Mullineux Schist Roundstone Chenin Blanc 2021, WO Swartland, 13.95% Abv.

1.7 g/l RS | 5.8 g/l TA | 3.40 pH

These very special and characterful grapes grown on Kasteelberg showcase the essence of the Mullineux estate, Roundstone, and its ability to define Chenin Blanc grown on Schist soils. These rocky soils limit vine size and so the clusters and individual grapes, in turn remain smaller with a higher skin to juice ratio, offering positive white-wine tannins and texture. At the winery the grapes are whole bunch pressed and the juice is handled oxidatively to protect it later in its life. All of the juice is racked to barrel (0% new because Andrea wants all of the elements of this wine’s terroir to show through so drinkers are tasting the soil and not the barrel, but older wood is still desired because of the positive micro-oxygenation effect it naturally has on the wine) where it undergoes natural primary and secondary fermentation and lives on the lees, un-stirred until racking out of barrel to prepare for bottling after 11 months.

Coming from fruit from a young vineyard of seven years old which was picked almost two to three weeks later than normal. The shallower, rockier soils of the Roundstone vineyard traditionally yield more stone fruit aromatic nuances with the 2021 expression also boasting multiple layers of white and green citrus, pear puree, golden delicious apples and complex white peach notes intertwined with savoury dried herbs and subtle struck flint reductive hints. On the palate the wine is full and expansive but wonderfully precise and seamless, gliding over the palate with hints of honey of white toast, quince, white peach puree and an incredible concentration before melting away slowly to leave a dry, picante, phenolic tinged impression on the finish. A wine with striking depth, concentration and generosity. Drink now and over the next 15+ years.

(Wine Safari Score: 96+/100 Greg Sherwood MW)

Mullineux Iron Rondomskrik Chenin Blanc 2021, WO Swartland, 12.65% Abv.

1.5 g/l RS | 5.7 g/l TA | 3.49 pH

Grown on the Iron soils on the rolling red hills that surround Malmesbury, these vineyards grow on the clay and gravel rich Koffieklip that is very good at holding water and very generous during primary growth in the sprint, but then around verasion, the clay in the soil stops releasing moisture and the vine compensates during this quick ripening phase by making the smallest of grapes, but because of the canopy, the skins are not too thick. This gives us wines that are rich and round, yet for some reason, always the lowest alcohol conversions for similar sugars across the Single Terroir Range (they are all picked at the same ripeness). At the winery the grapes are whole bunch pressed and the juice is handled oxidatively to protect it later in its evolution. All of the juice is then racked into used oak barrels (older wood is still desired because of the positive micro-oxygenation effect it naturally has on the wine) where it undergoes natural primary and secondary fermentation and lives on the lees, un-stirred until racking out of barrel to prepare for bottling after 11 months.

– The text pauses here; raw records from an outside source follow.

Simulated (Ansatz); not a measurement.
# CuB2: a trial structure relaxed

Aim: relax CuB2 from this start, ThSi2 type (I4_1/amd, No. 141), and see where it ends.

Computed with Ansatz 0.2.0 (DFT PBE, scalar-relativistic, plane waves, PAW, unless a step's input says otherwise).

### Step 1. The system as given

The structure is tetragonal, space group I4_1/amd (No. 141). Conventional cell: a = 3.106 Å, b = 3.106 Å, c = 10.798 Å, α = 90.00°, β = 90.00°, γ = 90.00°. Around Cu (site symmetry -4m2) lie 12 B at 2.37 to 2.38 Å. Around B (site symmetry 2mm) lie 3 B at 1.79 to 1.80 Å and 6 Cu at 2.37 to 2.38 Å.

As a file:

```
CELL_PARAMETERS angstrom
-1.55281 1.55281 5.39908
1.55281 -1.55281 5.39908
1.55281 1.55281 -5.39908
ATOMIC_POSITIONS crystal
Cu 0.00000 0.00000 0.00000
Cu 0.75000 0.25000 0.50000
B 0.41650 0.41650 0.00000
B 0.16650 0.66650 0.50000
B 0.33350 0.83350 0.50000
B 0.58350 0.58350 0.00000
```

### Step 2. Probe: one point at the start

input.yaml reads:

Only the second white single terroir expression produced from this white vineyard, the aromatics boast and incredibly reductive character with notes of struck flint, wet river stones and wet hay. Always a wine that tends toward reduction making it a real characteristic of the vineyard, even with oxidative handling. The palate is smoky and chalky, thoroughly mineral driven at the moment but with big mid-palate weight and concentration from a high dry extract. There is plenty of inherent detail and precision, an incredibly fine line of acidity supporting distinct notes of quince, chamomile, green herbs, savoury bruised yellow orchard fruits and a dried mint leaf nuance on the long intense finish. This is a wine that will need some extra time in bottle to show at its best but should be a stunner when it approaches its peak maturity. Drink from 2024 to 2035+.

(Wine Safari Score: 95+/100 Greg Sherwood MW)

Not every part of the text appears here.